But 2b is perfect because that's exactly when the signal would be delivered by
hardware.  We could improve things by allowing case 2a to continue translation
in the new page, but that may be rare enough not be worth the extra checks.

I will say that it's probably worth moving the sense of the check.  One can
achieve the same results by subtracting from next_page_start when it is
initialized.  That moves the arithmetic out of the loop, and also allows you to
write a larger comment about the logic and not have to place it in the middle
of this rather large while condition.


r~


[1] Why 32 when the maximum insn size is more like 15 bytes, I don't know.  But
it likely doesn't matter since I'd expect such large TB's to fill up the opcode
buffer first.  There would have to be a lot of nops on that page.

[2] Or ought to have done so, for a well written translator.

[3] Hello, MIPS.  Leon, the test for mips is (now) incorrect:

        if ((ctx.pc & (TARGET_PAGE_SIZE - 1)) == 0)
            break;

may never succeed for mips16 and micromips.
Peter Maydell Oct. 23, 2014, 4:25 p.m. UTC | #4
On 23 October 2014 17:15, Richard Henderson <rth@twiddle.net> wrote:
> [1] Why 32 when the maximum insn size is more like 15 bytes, I don't know.  But
> it likely doesn't matter since I'd expect such large TB's to fill up the opcode
> buffer first.  There would have to be a lot of nops on that page.

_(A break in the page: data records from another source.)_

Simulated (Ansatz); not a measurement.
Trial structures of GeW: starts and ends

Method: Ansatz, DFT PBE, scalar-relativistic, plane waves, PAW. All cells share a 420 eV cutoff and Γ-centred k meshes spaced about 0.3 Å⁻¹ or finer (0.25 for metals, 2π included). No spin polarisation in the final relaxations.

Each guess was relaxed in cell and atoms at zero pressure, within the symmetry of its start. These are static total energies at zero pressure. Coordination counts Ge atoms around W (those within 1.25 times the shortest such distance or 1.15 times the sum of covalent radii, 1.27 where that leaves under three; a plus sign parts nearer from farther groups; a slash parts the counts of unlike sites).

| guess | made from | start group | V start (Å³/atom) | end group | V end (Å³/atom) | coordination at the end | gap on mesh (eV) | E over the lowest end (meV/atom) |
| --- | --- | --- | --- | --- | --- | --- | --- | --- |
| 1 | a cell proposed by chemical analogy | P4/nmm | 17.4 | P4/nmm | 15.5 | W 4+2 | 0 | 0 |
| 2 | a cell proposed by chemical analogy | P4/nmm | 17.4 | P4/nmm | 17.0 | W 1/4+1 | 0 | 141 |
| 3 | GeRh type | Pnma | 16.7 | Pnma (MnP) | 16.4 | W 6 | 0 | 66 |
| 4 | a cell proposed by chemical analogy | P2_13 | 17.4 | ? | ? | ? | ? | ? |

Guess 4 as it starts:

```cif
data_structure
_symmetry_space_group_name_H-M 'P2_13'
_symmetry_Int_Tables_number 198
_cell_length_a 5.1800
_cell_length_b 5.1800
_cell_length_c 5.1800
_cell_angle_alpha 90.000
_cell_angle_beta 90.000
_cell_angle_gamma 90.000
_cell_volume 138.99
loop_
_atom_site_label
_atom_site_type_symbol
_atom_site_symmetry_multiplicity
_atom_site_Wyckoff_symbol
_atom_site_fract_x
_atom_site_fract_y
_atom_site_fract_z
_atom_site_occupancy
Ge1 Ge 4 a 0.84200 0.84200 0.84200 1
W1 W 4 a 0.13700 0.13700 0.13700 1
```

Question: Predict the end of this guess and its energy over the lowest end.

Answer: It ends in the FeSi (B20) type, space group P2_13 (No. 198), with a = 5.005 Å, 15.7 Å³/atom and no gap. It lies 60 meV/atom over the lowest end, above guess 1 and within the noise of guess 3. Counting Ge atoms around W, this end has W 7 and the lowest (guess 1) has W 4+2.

Do we actually correctly GPF if the guest hands us an instruction
with a huge long set of prefix bytes? I can't see anything obviously
in the code that catches this case...

-- PMM
Richard Henderson Oct. 23, 2014, 4:33 p.m. UTC | #5
On 10/23/2014 09:25 AM, Peter Maydell wrote:
> On 23 October 2014 17:15, Richard Henderson <rth@twiddle.net> wrote:
>> [1] Why 32 when the maximum insn size is more like 15 bytes, I don't know.  But
>> it likely doesn't matter since I'd expect such large TB's to fill up the opcode
>> buffer first.  There would have to be a lot of nops on that page.
> 
> Do we actually correctly GPF if the guest hands us an instruction
> with a huge long set of prefix bytes? I can't see anything obviously
> in the code that catches this case...

No, I don't think we check for that at all.


r~
Pavel Dovgalyuk Oct. 24, 2014, 5:24 a.m. UTC | #6
> From: Richard Henderson [mailto:rth7680@gmail.com] On Behalf Of Richard Henderson
> On 10/21/2014 05:14 AM, Pavel Dovgalyuk wrote:
> > Sometimes page faults happen during the translation of the target instructions.
> > To avoid the faults in the middle of the TB we have to stop translation at
> > the end of the page. Current implementation of ARM translation assumes that
> > instructions are aligned to their own size (4 or 2 bytes). But in thumb2 mode
> > 4-byte instruction can be aligned to 2 bytes. In some cases such an alignment
> > leads to page fault.
> > This patch adds check that allows translation of such instructions only in
> > the beginning of the TB.
> >
> > Signed-off-by: Pavel Dovgalyuk <pavel.dovgaluk@ispras.ru>
> > ---
> >  target-arm/translate.c |    3 ++-
> >  1 files changed, 2 insertions(+), 1 deletions(-)
> >
> > diff --git a/target-arm/translate.c b/target-arm/translate.c
> > index 2c0b1de..bc3a16b 100644
> > --- a/target-arm/translate.c
> > +++ b/target-arm/translate.c
> > @@ -11124,7 +11124,8 @@ static inline void gen_intermediate_code_internal(ARMCPU *cpu,
> >               !cs->singlestep_enabled &&
> >               !singlestep &&
> >               !dc->ss_active &&
> > -             dc->pc < next_page_start &&
> > +             /* +3 is for unaligned Thumb2 instructions */
> > +             dc->pc + 3 < next_page_start &&
> 
> I'd like to know more about the problem you're seeing here.
> 

The problem is coupled with the execution determinism.
Consider the following two cases:

      0x0000ffa insn0
TB1   0x0000ffc insn1
TB2   0x0000ffe insn2
      0x0001002 insn3

In different execution scenarios TB may start from address TB1 or TB2.
when the page 0x1000 is not mapped, translation of insn2 will cause an exception.
In first case exception appears after executing insn0 and in second case - after insn1.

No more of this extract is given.